The “nuclear option”: Why does it matter?

Scaffolding has been removed from the upper section of the U.S. Capitol dome as the Architect of the Capitol works to complete the Capitol Dome Restoration Project before the 2017 presidential inauguration. 

Bill Clark/CQ Roll Call/AP

What it is:

The “nuclear option” refers to a change in the Senate rules to eliminate the option of filibustering a Supreme Court nominee, bringing the votes necessary to approve that nominee from 60 down to 51. It has been termed the “nuclear option” because it is generally regarded as a drastic move that, if taken, would fundamentally alter the Senate’s function in the government.

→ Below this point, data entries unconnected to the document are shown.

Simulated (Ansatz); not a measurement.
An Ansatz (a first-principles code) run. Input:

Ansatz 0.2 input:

Some background: President Trump announced Tuesday that he will nominate Federal Appeals Court Judge Neil Gorsuch to the Supreme Court. Democrats are considering whether to mount a filibuster and force Republicans to obtain a 60-vote majority to advance Gorsuch’s nomination. Because Republicans currently hold only 52 seats, a filibuster would force them to win support from at least eight Democrats to proceed. If Democrats successfully blockade Gorsuch’s nomination by denying him 60 votes, some Republicans, including President Trump, have said Senate Majority Leader Mitch McConnell should invoke the “nuclear option” to remove the Supreme Court filibuster and push Gorsuch through with just 51 votes.

How it could affect people:

The Supreme Court is the most powerful court in the land, and its decisions affect every facet of American life – social, political, economic, and more. Supreme Court justices enjoy lifetime tenure, so someone as young as Gorsuch, who’s 49 years old, could serve for many decades before stepping down. His opinions, if he’s confirmed, could affect American jurisprudence for centuries.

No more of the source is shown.